Washington State University

Pullman, WA 99164

509-335-3743 (phone)

509-335-2722 (fax)

ABSTRACT

The combination of the Bayesian inference and the Markov Chain Monte Carlo (MCMC) technique provides an effective approach for quantifying the uncertainties in the process-based soil greenhouse gas (GHG) emission models. In this paper, the most important procedure, the Metropolis-Hastings sampling, was investigated in details by comparing four univariate proposal distributions (symmetric/asymmetric uniform, and symmetric/asymmetric normal) and one multivariate normal proposal distribution. As a result of the case study on the SoilGHG model, almost all the posterior parameter ranges from the multivariate distribution shrank into an order of magnitude, even for those parameters with wide posterior ranges using the univariate distributions. The narrow standard deviation (below 10% of the mean value) meant small simulation errors in the SoilGHG model. The simulation errors in CO2 fluxes were much larger than those in N2O fluxes, which resulted in a greater importance in model structure than in model parameters for CO2 simulations, and this was opposite for N2O simulations. Significant implications from this study include: (i) deriving the covariance matrix of parameters for the multivariate normal proposal distribution based on the sampling results from the univariate distributions; and (ii) updating a single parameter rather than to update the entire parameter vector each time. The discussions on the uncertainties from different sources indicated that the model parametric and structural uncertainties could be controlled within a reasonable range using the SoilGHG model, and the measurement errors in gas fluxes and the uncertainties in model initialization were also important for model applications.
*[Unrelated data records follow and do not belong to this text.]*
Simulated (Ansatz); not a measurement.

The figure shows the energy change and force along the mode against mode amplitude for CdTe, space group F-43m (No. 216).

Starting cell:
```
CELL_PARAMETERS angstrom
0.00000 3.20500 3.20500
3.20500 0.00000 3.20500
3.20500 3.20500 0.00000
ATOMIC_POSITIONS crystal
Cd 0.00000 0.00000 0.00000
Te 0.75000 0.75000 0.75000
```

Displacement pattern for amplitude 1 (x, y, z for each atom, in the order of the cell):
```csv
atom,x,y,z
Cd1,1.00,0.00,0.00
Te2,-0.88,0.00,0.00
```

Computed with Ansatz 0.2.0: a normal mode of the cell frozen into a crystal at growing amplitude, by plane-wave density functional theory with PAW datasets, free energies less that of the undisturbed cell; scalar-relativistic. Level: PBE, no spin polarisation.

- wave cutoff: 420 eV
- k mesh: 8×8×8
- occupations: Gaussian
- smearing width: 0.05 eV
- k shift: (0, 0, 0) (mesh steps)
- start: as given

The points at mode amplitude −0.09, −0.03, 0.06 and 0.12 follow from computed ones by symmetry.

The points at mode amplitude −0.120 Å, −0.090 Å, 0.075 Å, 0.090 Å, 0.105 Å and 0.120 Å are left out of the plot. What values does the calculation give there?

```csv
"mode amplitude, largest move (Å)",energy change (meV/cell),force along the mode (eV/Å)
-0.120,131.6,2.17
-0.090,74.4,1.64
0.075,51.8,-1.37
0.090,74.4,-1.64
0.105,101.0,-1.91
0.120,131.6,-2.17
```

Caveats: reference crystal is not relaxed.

Key words: Bayesian inference; greenhouse gas (GHG); Markov Chain Monte Carlo (MCMC); model uncertainty

1. Introduction

[1] Process-based mathematical models have been developed to simulate the greenhouse gas (GHG) emissions as an important part of the carbon-nitrogen dynamics in soils (Chen et al., 2008; Ma and Shaffer, 2001; Smith et al., 1997; Wu and McGechan, 1998). However, the studies on the uncertainties in these models and model applications are limited (Wang and Chen, 2010). A subjective interpretation of uncertainty is “the degree of confidence that a decision maker has about possible outcomes and/or probabilities of these outcomes” (Refsgaard et al., 2007). Uncertainty assessment is therefore important when models are used for decision-making. Uncertainty analysis will not only gives the uncertainty from different sources (i.e., model parameters, model structure, model inputs and outputs), but also gives an evaluation of model performance and limitations.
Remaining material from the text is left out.